But it may be absent for a quarter of the population who use Amazon-branded streaming devices thanks in large part to an ongoing dispute between the company over advertisement inventory.
The Wall Street Journal reports Amazon and Disney are currently arguing over how much advertisement inventory the Seattle-based retailer will control on apps run by the Burbank-based entertainment company.
Though not detailed in the report, the affected apps appear to include those operated by Disney that run so-called “pre-roll” video advertisements that appear before shows and movies. Disney+, the $7 a month service that will comprise of programming from Marvel, Lucasfilm, Pixar and Fox, is not expected to have any advertising, but certain other Disney-operated TV apps do, including ABC Now, FX Now, Disney Channel and ESPN+.
If the two sides cannot come to an agreement over the ad inventory, those apps could be removed from Amazon’s Fire TV app store, the report says. It would also mean Disney+ would likely not come to Amazon Fire TV devices when it launches. Amazon devices were notably absent in press materials about the forthcoming streaming service when it was announced earlier this year.

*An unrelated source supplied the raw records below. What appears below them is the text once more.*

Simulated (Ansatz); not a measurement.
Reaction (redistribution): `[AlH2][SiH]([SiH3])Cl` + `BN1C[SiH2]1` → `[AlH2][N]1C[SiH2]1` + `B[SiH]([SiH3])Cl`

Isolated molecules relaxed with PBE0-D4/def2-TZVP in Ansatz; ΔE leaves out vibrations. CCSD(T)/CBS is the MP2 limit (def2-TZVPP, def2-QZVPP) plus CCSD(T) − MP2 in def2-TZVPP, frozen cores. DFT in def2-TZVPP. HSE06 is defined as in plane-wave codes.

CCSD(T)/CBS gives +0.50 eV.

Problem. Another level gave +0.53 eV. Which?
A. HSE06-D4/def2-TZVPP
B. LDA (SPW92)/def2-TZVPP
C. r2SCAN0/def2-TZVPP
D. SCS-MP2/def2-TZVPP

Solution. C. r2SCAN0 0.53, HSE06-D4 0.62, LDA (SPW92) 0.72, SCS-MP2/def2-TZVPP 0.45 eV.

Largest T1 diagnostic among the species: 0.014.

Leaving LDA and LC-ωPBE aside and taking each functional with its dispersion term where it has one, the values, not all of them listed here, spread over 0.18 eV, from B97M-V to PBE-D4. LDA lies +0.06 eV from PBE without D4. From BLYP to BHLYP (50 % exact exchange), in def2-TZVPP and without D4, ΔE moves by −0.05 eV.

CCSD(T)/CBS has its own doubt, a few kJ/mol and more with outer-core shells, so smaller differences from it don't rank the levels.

Amazon is notoriously aggressive when it comes to the services offered through its app stores for TV and tablet devices. There are several streaming sports services that are not offered within the Amazon ecosystem, and Amazon users were left without several Google apps — including the popular video service YouTube — after Google and Amazon began fighting over hardware sales in late 2017. YouTube returned to Amazon devices earlier this year after both sides made up.
Around 29 percent of households use Amazon Fire TV devices, including Fire TV Stick and Fire TV Cube, according to data provided by Strategy Analytics. Over 40 percent of households use Roku devices, while Google and Amazon streaming hardware comprise a little more than 25 percent of the streaming TV market share.
For years, Amazon has been the outlier in the streaming market in that it offered both streaming TV hardware and a streaming TV service, Prime Video (Apple and Roku now have their own streaming video services). But Amazon devices, which run a version of Google’s Android software, are popular with hobbyists and hackers who like to add apps and operating systems not officially sanctioned by Amazon by “sideloading” services through a feature intended for developers.
Disney currently has several Android apps available, and Disney+ is expected to launch on Android next month. If the apps are available on Android but not Amazon, some intrepid users will likely figure out how to install them anyway.